Germany: Overview on the Digital Services Act (DSA)

The Digital Services Act (DSA) was finally adopted on 19 October 2022 and published on 27 October 2022. The following provides an overview of this important piece of European legislation.

Who is affected?

B2B and B2C providers of digital intermediary services (intermediaries) who provide users/recipients with access to goods, services and content. In particular, providers of

(a) mere conduit services (Art. 3 lit. g sublit. i), such as internet exchange points, wireless access points, virtual private networks and DNS services;

(b) caching services (Art. 3 lit. g sublit. ii), such as content delivery networks, reverse proxies and content adaptation proxies;

(c) hosting services (Art. 3 lit. g sublit. iii), such as cloud computing and web hosting;

(d) online platforms (Art. 3 lit. i), such as social networks and online marketplaces; and

(e) online search engines (Art. 3 lit. j).
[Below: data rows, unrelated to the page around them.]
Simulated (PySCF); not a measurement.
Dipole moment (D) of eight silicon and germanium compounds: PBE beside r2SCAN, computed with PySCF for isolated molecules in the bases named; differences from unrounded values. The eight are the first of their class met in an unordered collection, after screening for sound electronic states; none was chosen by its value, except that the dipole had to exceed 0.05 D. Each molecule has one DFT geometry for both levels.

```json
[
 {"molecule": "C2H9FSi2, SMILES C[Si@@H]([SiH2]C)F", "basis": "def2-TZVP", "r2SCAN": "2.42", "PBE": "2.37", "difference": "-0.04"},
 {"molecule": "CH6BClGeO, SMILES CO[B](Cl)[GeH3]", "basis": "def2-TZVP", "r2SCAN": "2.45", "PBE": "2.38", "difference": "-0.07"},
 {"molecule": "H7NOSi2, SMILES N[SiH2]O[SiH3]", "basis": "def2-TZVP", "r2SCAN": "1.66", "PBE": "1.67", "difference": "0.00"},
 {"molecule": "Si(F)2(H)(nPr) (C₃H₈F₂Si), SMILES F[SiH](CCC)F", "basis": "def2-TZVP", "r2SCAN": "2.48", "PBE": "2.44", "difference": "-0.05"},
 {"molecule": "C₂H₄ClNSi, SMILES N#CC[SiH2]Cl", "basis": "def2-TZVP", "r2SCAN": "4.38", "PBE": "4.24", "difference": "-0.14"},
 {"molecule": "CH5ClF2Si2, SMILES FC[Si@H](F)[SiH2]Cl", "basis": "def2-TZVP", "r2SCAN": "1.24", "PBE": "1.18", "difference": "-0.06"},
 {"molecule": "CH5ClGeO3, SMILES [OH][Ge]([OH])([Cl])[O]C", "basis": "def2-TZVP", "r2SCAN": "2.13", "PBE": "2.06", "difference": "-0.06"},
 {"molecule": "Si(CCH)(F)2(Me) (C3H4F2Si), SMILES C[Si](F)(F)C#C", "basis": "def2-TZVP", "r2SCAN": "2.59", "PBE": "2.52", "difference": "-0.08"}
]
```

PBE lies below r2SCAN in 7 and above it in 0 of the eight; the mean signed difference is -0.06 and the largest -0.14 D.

    The most comprehensive and at the same time strictest requirements apply to very large online platforms (VLOPs) and very large online search engines (VLOSEs) with at least 45 million average monthly active users/recipients within the EU.

    The DSA affects such providers if they have (a) an establishment within the EU or (b) otherwise a so-called substantial connection to the EU (Art. 3 lit. e). Such substantial connection is inter alia given, when the respective provider has a significant number of users/recipients in one or more EU Member States in relation to their population or targets activities in one or more EU Member States. Indicators can be language, currency, top level domain of an EU Member State or the delivery of products/services to the EU. In contrast, the mere accessibility of a website alone does not suffice.

    Certain exemptions will apply to small companies and micro enterprises (Art. 19 and 29).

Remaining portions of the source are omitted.